One of the more frustrating experiences in movie viewing is when a story has an intriguing setup, but when it comes time to pay it off, it's at best anticlimatic and more likely annoying to infuriating. Such as it is with Heretic, art house darling studio A24's latest horror film which has disappointment in common with releases like Y2K (just viewed a few nights ago) and MaXXXine from last summer.
Heretic follows Mormon missionaries Sister Barnes (Sophie Thatcher, Yellowjackets) and Sister Barnes (Chloe East, The Fabelmans) as they struggle to make converts. When not being rebuffed by people walking by, they're being pranked by cruel teenagers. As they approach their last lead, it begins to rain. Answering the door is Mr. Reed (Hugh Grant), who invites them in. They initially demur because it's required for a female to be present, but he assures them his wife is home baking blueberry pie. He also asks if they have a problem with there being metal in the walls and ceiling. Ruh-roh.
Initially, Reed seems like a very interested customer as he already has a heavily annotated copy of the Book of Mormon (the Mormon Bible, not the Broadway musical), but as the referenced Mrs. Reed never appears, the girls begin to get more concerned. This concern rises to mild panic as they realize the front door is locked and they have no cell signal due to the Faraday cage construction he mentioned. And the smell of blueberry pie? It was a scented candle. (Not a spoiler; it's in the trailer.)
Venturing further into the house, they find Reed waiting in a large room with a vaguely churchish vibe. Here's where things kick into gear as he challenges the claims of religions to be the "One True Faith" by analogizing various editions of Monopoly & the similarity between The Hollies' "The Air That I Breathe" with Radiohead's "Creep" and Lana Del Rey's "Get Free" with the point being all religions are just ripping off each other. He then tells them they are free to go, but must choose between doors labeled "Belief" and "Disbelief."
What happens when they make their choice comprises the back half of Heretic and it's where things begin to fall apart storywise as co-writers/directors Scott Beck and Bryan Woods (whose last film was the forgettable Adam Driver vs. dinosaurs sci-fi flick 65) find themselves unable to deliver on the heady premise and it spirals into more far-fetched situations which raise more questions as to what is the One True Religion. (Which everyone who watches The Simpsons knows is a mix of voodoo and Presbyterian.)

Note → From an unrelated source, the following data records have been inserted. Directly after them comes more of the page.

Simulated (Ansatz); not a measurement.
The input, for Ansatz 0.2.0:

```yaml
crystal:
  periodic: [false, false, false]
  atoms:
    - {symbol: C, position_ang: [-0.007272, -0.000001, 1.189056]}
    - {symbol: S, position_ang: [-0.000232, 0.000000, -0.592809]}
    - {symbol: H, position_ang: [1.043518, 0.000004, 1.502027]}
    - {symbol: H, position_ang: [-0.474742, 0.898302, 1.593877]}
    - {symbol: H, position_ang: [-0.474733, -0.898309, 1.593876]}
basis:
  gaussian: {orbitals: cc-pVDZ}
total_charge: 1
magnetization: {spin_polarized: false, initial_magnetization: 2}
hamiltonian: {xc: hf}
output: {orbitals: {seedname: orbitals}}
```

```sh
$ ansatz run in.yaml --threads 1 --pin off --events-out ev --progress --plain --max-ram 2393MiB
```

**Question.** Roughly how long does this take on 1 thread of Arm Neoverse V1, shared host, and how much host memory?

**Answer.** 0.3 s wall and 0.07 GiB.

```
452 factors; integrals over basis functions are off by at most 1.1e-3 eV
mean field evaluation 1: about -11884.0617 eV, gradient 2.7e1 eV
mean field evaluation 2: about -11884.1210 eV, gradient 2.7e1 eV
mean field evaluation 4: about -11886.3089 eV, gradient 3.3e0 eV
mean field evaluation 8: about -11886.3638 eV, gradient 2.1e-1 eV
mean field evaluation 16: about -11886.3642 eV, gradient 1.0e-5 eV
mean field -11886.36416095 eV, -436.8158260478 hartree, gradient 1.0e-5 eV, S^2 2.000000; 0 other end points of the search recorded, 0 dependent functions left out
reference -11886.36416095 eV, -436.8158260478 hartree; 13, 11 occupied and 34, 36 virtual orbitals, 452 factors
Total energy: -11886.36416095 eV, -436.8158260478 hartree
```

The more I thought about the last act, the madder I got to the point where I'd docked a point from its initial 7/10 score before going to bed then knocking off another while eating breakfast. Many movies require some suspension of disbelief, but Heretic requires leaps of faith that Evel Knievel couldn't clear beginning with the entire premise resting on Reed constructing this test of faith & rigged house with timed locks and signal-blocking construction seemingly in preparation for these two girls to arrive. What would've happened if two male Elders knocked on his door? How did he get elements for his scheme without anyone noticing?
That a movie about faith literally ends with a deus ex machina is stock horror movie stuff, but divorced from the premise that drew us in. The final shot is also another one of those "What does it really mean? things which bugged me the other night with Juror #2.
It's too bad because the thesis is interesting and the performances are uniformly solid beginning with Grant's calibrated descent from charming to threatening, but he's undercut by the screenplay's tropes. Anyone really surprised by Grant's later career moves must not have seen him in 2012's Cloud Atlas where he played a half-dozen wildly different characters.
Even while the overall story falters on horror tropes and contrivances, it's too its credit that it doesn't play the Sisters as total naifs as they both call BS on Reed's arguments and never succumb to helpless damseling. However, a detail about Barne's again raises questions about what she's doing in her free time.
In my 65 review linked above, I called into question Beck and Woods' writing skills as their script seemed vastly inferior to their A Quiet Place script which must have been vastly rewritten by director and star John Krasinski and my doubts continue here. While they stage their tale with good visual style, aided by Chung Chung-hoon's shadowy cinematography, the writing lets things down.
Score: 5/10. Catch it on cable/streaming.